As an individual, you can ‘spring clean’ your tax. There are a lot of suggestions below which could save you paying tax that you should not be paying.
A good example of pre-paying expenses is income protection. If you are paying a monthly premium you can prepay the rest of the premium and claim a tax deduction for your full years premium. The key is to pay these expenses before the 30th of June. Other examples of expenses are: Interest on investment loans, rental property repairs and expenses like Investment property insurances, memberships and subscription and rates- if it is an investment property. However, you may want to check your contracts to ensure that there are no terms and clauses which prevent you from making extra payments (like with a fixed loan for example).
On the topic of income protection, we cannot stress enough the need to make sure you protect your family, lifestyle and personal situation. Not only do you get the peace of mind if something should happen, you are protected financially. You may also be entitled to a tax deduction.
Do you work outdoors? If you are a plumber, electrician, gardener or builder, you are probably very aware you can claim safety gear. We have recently noticed a number of outdoor workers not claiming the less obvious items and missing out on valuable deductions.

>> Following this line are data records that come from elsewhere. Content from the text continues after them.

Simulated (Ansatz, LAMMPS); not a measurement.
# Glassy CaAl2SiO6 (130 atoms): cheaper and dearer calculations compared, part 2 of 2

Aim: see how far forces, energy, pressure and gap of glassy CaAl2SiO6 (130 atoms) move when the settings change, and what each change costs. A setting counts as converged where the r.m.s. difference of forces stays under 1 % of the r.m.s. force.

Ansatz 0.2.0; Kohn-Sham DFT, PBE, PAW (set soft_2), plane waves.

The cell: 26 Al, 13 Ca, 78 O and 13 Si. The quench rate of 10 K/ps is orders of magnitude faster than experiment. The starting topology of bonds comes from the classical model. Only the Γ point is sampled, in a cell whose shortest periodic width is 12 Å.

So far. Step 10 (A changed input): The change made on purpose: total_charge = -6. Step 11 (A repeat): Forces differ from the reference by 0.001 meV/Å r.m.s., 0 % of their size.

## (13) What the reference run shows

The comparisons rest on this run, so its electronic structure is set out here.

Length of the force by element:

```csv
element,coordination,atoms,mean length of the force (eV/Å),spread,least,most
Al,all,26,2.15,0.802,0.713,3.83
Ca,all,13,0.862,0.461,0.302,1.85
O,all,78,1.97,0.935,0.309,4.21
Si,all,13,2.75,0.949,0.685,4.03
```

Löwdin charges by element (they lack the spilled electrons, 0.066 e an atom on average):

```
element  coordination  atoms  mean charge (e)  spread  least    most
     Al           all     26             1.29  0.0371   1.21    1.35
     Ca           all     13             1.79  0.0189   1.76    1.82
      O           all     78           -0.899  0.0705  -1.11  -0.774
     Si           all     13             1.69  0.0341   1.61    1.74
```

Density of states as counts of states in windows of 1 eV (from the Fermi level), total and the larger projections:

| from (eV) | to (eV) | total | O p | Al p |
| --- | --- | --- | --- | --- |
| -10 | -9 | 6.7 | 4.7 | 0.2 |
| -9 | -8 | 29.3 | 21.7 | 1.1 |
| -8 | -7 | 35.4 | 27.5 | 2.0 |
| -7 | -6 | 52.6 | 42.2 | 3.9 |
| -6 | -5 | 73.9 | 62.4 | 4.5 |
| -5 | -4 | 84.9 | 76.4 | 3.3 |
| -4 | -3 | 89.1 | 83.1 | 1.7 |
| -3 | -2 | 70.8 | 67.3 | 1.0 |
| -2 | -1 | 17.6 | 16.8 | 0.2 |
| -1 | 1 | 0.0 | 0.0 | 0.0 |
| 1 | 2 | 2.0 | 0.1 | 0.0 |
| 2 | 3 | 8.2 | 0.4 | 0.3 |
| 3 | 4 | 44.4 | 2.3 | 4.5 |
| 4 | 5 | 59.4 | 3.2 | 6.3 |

For people who work in an outdoor environment most of the time, you can also claim items such as sunscreen, hats and sunglasses. Please keep receipts for these items if you wish to claim them as a tax deduction.
Don’t have a receipt? No problem, refer to the article here which explains the ATO’s position on how to claim these items without a receipt.
What is your retirement strategy? Regardless of what it is, superannuation is a tax effective vehicle to assist your retirement strategy.
For everyone the concessional tax deductible superannuation threshold is $25,000. Which means you can sacrifice more into super, assist in your retirement and save on tax.
This may be an opportunity to review contractual agreements with employers before 30th June because an individual cannot make a salary sacrifice arrangement for income already earned. Other things that can be salary sacrificed include motor vehicle expenses and school fees.
Have you changed cars? Did you do more business travel than normal over the last 3 months? These are really important questions to determine the amount you are claiming on your car. It is important not to assume the expense and kilometres would be the same when you change cars even if it is the same model and make of car.
There are two methods of claiming your car expenses.
Have you been putting off giving because you haven’t had time or not sure what charity to give to? A deduction to a registered charity over $2 is claimable. If you are unsure of what to claim or what organisation to give to, we have strategic alliances and are always happy to provide guidance. If you need more help regarding giving to a charity, make an appointment here.
Before the year ends, you should review the gains and losses within your investments before the financial year-end. This will give you an opportunity to balance and realise capital losses versus any capital gains. If possible, you should consider deferring the realisation of your capital gains until July 30.
We had a client who needed advice on Capital Gains Tax. She owned two houses. She was unaware which house should be sold and asked for our advice. We can help with a strategy to minimise your capital gains exposure and take advantage of any concessions applicable to you.
Ensure you have a good filing system in place. A really good way to track your expenses is to have electronic files. Paper receipts can fade or get lost or tear. If you have a smart phone or a scanner take a photo of the receipt and then name and file the photo or scanned image for easy access. A good idea would be to sort the images on an online service like Dropbox or iCloud so they can’t get lost or destroyed.
If you are unsure, it may be worth a quick phone call to us. In simple terms it is better to pay off your loans that have no tax implications. That is, loans used to purchase personal items not for investment/ business purposes like furniture and holidays.
It may be time to review your interest rates. In principle, you should be getting the lowest rate on items that aren’t tax deductible and minimise non-deductible interest. If you are unsure the rate you are getting is the best, don’t hesitate to call us and we can refer you to one of our mortgage brokers.
We recently had an experience where a client had used a quantity surveyor which was cheaper to value their investment property. As a result, the client missed out on higher depreciation/ write offs not only for the year but also every year after that!
Where this is concerned, look for overall value. We were told recently by one of the companies that a good test to determine if you are missing out on valuable deductions is to look at the value of your hot water service. If the value they put on the report is less than $1,300 it is likely you are not being tax efficient. Give us a call if you are unsure.
If you have never used a quantity surveyor before, now is the time to act, as you maybe able to amend for the last two tax years.